Keep everyone waiting to go to dinner after the job talk, while you play pool. Then spend the entire dinner telling everyone why you should have won that game.
On the other hand, apparently it's fine (at my Leiter-ranked department) to:
Give a talk that lacks an argument but demonstrates how many urban myths about masturbation you believe. Bonus points if you fail to answer a single question in the discussion after the paper.
Some serious ones...
Don't ask questions you could have easily answered yourself from our webpage.
Don't ask a question you could have answered by looking around campus.
Don't let your obvious disdain for our college/campus/region show -- even if you could "do better", you haven't so far.. thus, you applied to us.
Wait, I know I shouldn't lick the plates of others, but I can't even lick my own? Man, this is a conservative discipline.
Is sleeping with a search committee member a "do" or a "don't"?
"Anonymous said...
Is sleeping with a search committee member a "do" or a "don't"?"
In other words, should you do or not do a search committee member?
How many urban myths about masturbation are there, anyway? I'm imagining some paper about growing hair on one's hands or something...
Here's a don't for interviewers:
Don't forget to pick up a candidate up at the airport when s/he arrives for the interview.
Corollary: don't fail to realize that the candidate you neglected to pick up at the airport is in town until the next day.
[Spoiler alert: surprisingly, the lost candidate was offered the job ... and took it.]
Don't mix up your host campus with another school where you'd rather be hired.
True story: When asked why a finalist wanted to teach at our school, X State University, the candidate replied: because University of X (an entirely different university in the state) is a great institution and it would be an honor to teach here.

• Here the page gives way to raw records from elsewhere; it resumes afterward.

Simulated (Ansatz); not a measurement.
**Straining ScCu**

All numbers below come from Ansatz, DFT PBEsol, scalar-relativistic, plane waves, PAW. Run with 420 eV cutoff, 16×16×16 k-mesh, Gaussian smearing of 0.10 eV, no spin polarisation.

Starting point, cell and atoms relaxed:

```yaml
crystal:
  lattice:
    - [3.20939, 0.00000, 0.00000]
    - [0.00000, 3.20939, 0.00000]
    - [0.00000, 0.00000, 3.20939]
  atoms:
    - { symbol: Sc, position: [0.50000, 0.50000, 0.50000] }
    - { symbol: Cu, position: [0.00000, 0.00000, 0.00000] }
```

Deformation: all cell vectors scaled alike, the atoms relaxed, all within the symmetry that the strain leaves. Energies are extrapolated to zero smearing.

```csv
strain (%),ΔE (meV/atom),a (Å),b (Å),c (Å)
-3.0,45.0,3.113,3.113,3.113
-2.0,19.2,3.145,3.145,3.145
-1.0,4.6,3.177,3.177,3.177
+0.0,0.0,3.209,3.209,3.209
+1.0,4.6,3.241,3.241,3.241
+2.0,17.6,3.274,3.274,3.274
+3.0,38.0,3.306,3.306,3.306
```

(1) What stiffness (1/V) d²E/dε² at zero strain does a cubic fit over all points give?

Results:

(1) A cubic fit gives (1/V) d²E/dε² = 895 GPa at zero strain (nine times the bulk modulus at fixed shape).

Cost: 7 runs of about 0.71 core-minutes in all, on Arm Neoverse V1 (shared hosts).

I'm intrigued by the urban myths about masturbation, too...
I’m the 6:22 poster. An example. A central claim of the job talk concerned the ‘war on masturbation’ in the unenlightened ‘70s: mothers coming into the bedrooms at night to sniff their daughter’s fingers and so on. Speaking as someone who fought in that war in that decade (on the winning side I think), I believe this is not only a false urban myth, but a misrepresented one; the candidate surely meant the ‘50s or early '60s. The talk went downhill from there.
Dear 6:22/11:38,
And how did he handle himself during the question period?
Well put, Crito, though perhaps the salient question is, "Did he handle himself during the Q&A?" A job talk or teaching demonstration about masturbation wouldn't go over well here, but I suspect that handling oneself during either would be the kiss (or wank) of death. But then again, this may be a regional thing (I'm in the upper Midwest). Spiros, the lucky bastard, claims to have had handlers -- sounds like a very progressive (and sassy) grad program...
Did the candidate demonstrate a firm grasp of the matter at hand?
(rimshot; audience silently trickles out of venue)
Don't check out of the hotel your host department booked for you because it fails to meet your standards and then check into another one without telling anybody.
A central claim of the job talk concerned the ‘war on masturbation’ in the unenlightened ‘70s: mothers coming into the bedrooms at night to sniff their daughter’s fingers and so on. Speaking as someone who fought in that war in that decade (on the winning side I think), I believe this is not only a false urban myth, but a misrepresented one; the candidate surely meant the ‘50s or early '60s.
Now I'm totally lost: did the candidate just get the decade wrong?
And, combining this thread with the one on Leiter -- if I google "war on masturbation", will I find the candidate? Let's see...
Don't mention masturbation at all during a campus interview unless it pertains directly to the advertised AOS. Even though it may be important for some religiously oriented departments to determine whether candidates actually indulge in the objectively disordered sexual behavior of masturbation, it is simply not polite to ask candidates whether they masturbate.
Well, a few years ago I was in charge of picking up a job candidate at the airport and take him to dinner. This was an assistant professor position and the candidate a newly minted PhD. The next day, while waiting for the candidate to come around the department, we learned that he had checked out of the hotel and left town, apparently because the welcoming committee that took him to dinner (composed by me -- an assistant professor at the time -- and a few graduate students) was not distinguished enough. Much to my amazement, he did get a job somewhere else (I assume they gave him the royal treatment there).
Someone I know, applying for her first job, was on a campus tour. By chance there was a Philosophy Society debate taking place, about masturbation. She was invited, and attended. The faculty were apologetic. She got the job.